I’ll take the gift over the surprise package

Naomi Ragen

One of the main responses you get when you send out e-mails from Israel concerning any U.S. presidential campaign is: mind your own business. I am always happy to tell people who give me this helpful advice that I am in the unique position of being an Israeli and an American, and therefore the election of the next president of the United States — and leader of the free world — is my business. And no, thanks for asking, I don’t see any conflict of interest. In fact, woe to such a time when the best person to defend the greatest democracy on earth is not the best person for Israel and the Jews.

There are two people in line to lead the free world. One would be a gift, the other a surprise package of unknown contents who might very well explode in our faces.

McCain gets the war in Iraq; Obama does not.

John McCain is a person who has given endlessly and unselfishly to his country, a person of unquestionable good character who understands the Middle East situation as only a military man who has suffered brutal torture can. McCain, the son and grandson of two four-star Navy admirals, spent five-and-a-half years in a Vietnamese prison. When his father, who was supreme commander of all U.S. forces in the Pacific during that war, tried to free him, he refused to go because other POWs were ahead of him in line. The Vietnamese beat him repeatedly and knocked out some of his teeth. He still refused to go.

He received a Silver Star, a Bronze Star, a Purple Heart, and a Distinguished Flying Cross. He has a son serving in Iraq and a daughter he and his wife, Cindy, a tireless activist for sick and at-risk children all over the world, adopted from Bangladesh. He has served in Congress since 1983. His voting record is not that of any cookie-cutter party hack. He is a man of principle, often at odds with his party machinery.

As for the strategic importance of winning the war in Iraq for the U.S. and for Israel, McCain gets it. As he said in an April 11, 2007 speech to the Virginia Military Institute:

“We are engaged in a basic struggle: a struggle between humanity and inhumanity; between builders and destroyers. If fighting these people and preventing the export of their brand of radicalism and terror is not intrinsic to the national security and most cherished values of the United States, I don’t know what is. Consider our other strategic challenges in the region: preventing Iran from going nuclear; stabilizing Afghanistan against a resurgent Taliban; the battle for the future of Pakistan, Egypt, Saudi Arabia and others; protecting Israel’s security; the struggle for Lebanon’s independence. Does any honest observer believe those challenges will be easier to confront and at lesser cost in American blood and treasure if the United States accepts defeat in Iraq?”

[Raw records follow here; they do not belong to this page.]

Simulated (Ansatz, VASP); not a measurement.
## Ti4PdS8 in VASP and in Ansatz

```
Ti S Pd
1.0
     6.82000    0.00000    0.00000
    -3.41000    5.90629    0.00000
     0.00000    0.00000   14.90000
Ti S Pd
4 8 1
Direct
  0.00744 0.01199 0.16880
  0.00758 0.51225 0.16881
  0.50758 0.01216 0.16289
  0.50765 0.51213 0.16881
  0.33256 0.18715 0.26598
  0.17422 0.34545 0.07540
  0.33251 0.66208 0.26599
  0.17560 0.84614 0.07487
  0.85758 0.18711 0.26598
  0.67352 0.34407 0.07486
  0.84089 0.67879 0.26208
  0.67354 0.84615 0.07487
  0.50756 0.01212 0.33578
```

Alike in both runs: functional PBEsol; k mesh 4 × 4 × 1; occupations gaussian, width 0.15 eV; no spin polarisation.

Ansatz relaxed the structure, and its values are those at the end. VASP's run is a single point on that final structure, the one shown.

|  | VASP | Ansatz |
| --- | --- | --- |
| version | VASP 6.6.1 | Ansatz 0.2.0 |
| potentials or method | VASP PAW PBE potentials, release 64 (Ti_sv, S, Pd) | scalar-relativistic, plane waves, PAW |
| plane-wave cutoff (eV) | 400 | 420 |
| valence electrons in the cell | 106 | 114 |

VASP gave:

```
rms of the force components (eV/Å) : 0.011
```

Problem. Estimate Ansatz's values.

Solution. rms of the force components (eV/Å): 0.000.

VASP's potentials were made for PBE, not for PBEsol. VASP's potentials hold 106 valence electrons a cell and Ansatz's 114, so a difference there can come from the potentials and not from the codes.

The second person in line to lead the free world is Barack Obama, a virtual unknown. The son of a twice-divorced white American woman who married two Muslim men — one from Kenya, the other from Indonesia — the junior senator from Illinois has lived in an America that has given him every opportunity. He’s had the best education America has to offer at Columbia and Harvard. His response was to join a church whose pastor says “God damn America” and accuses the government of white people of giving blacks AIDS.

He has never served in the military, never actually done much of anything, except get involved in politics. Since 2005, he’s sponsored 130 bills, 119 of which haven’t made it out of committee. As a state legislator, he voted “present” 130 times without taking a stand. He is a talker, not a doer.

As for the war in Iraq, as much at McCain gets it, Obama does not. From the beginning, he has voiced criticism about America’s involvement and often voted against measures that would help America win it. He predicted the surge would fail, and when it succeeded amazingly, he still didn’t change his mind: He “will give the military a new mission if he is elected president ending this war.”

Frankly, I can’t believe Obama has gotten this far. As Jonah Goldberg suggested in a Los Angeles Times op-ed column, Obama has been scripted to act presidential. What will happen when there is a 3 a.m. call and none of his 300 foreign policy advisers is available to tell him what to do?

As I sit in Israel, with an Iranian bomb hanging over our heads, Hamas on our southern border, and Hizbullah in the North, you can imagine who I would like on the other end of the phone when Israel has to call her friend in the White House. And with terrorism growing daily, I’m sure I’d feel the same way if I lived in America. I prefer the gift to the surprise package, and so should any sane person who hasn’t been brainwashed by media cheerleaders for the Obama campaign.